2. Immediately take 10 minutes in your car, at the subway station or at a coffee shop to initiate your notebook. Name your notebook/journal. I might name mine Tess’ financial freedom journal or Tess’ path to$280,000 annual income diary or Tess’ Emancipation Documentation.  Once you’ve given your journal a name, write a brief statement of what you want to have happen for you in the next 90 days.

3. Date your first future entry, and name the topic on which you’ll write on that next entry date. By doing this, you are creating a sense of importance and making an appointment for some “you” time, and giving yourself something to ponder between your first and second journal entry.

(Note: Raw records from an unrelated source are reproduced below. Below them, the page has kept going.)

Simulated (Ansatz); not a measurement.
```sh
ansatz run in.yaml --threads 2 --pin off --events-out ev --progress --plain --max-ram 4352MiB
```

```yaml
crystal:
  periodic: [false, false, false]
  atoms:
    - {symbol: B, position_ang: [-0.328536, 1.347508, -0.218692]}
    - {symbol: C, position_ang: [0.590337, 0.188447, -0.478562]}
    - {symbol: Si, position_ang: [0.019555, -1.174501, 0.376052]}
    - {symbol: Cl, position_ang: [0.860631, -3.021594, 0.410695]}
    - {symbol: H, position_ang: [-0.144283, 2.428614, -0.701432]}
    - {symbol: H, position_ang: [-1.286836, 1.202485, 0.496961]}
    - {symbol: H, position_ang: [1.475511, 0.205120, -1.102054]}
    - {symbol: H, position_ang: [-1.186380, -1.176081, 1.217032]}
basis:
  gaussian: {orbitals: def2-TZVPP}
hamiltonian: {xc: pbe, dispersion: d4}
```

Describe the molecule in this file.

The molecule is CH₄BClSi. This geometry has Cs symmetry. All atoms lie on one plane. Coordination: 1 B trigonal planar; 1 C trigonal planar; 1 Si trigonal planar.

4. Put your notebook/journal into your briefcase or purse. Knowing it’s in there will be a reminder of your appointment and a reminder to think about your next writing topic. I pre-name my blog topics so that I don’t experience writer’s block. If I give myself the direction of a topic to write on, I’m more likely to get right to it. My edits may be many, but putting the pen to paper is easy.

5. Reread and review your journal entries during the specified 90 day period. You’ll come to enjoy reading your hopes and aspirations and plans  as much as you enjoy reading the hopes and plans of characters from your childhood treasures.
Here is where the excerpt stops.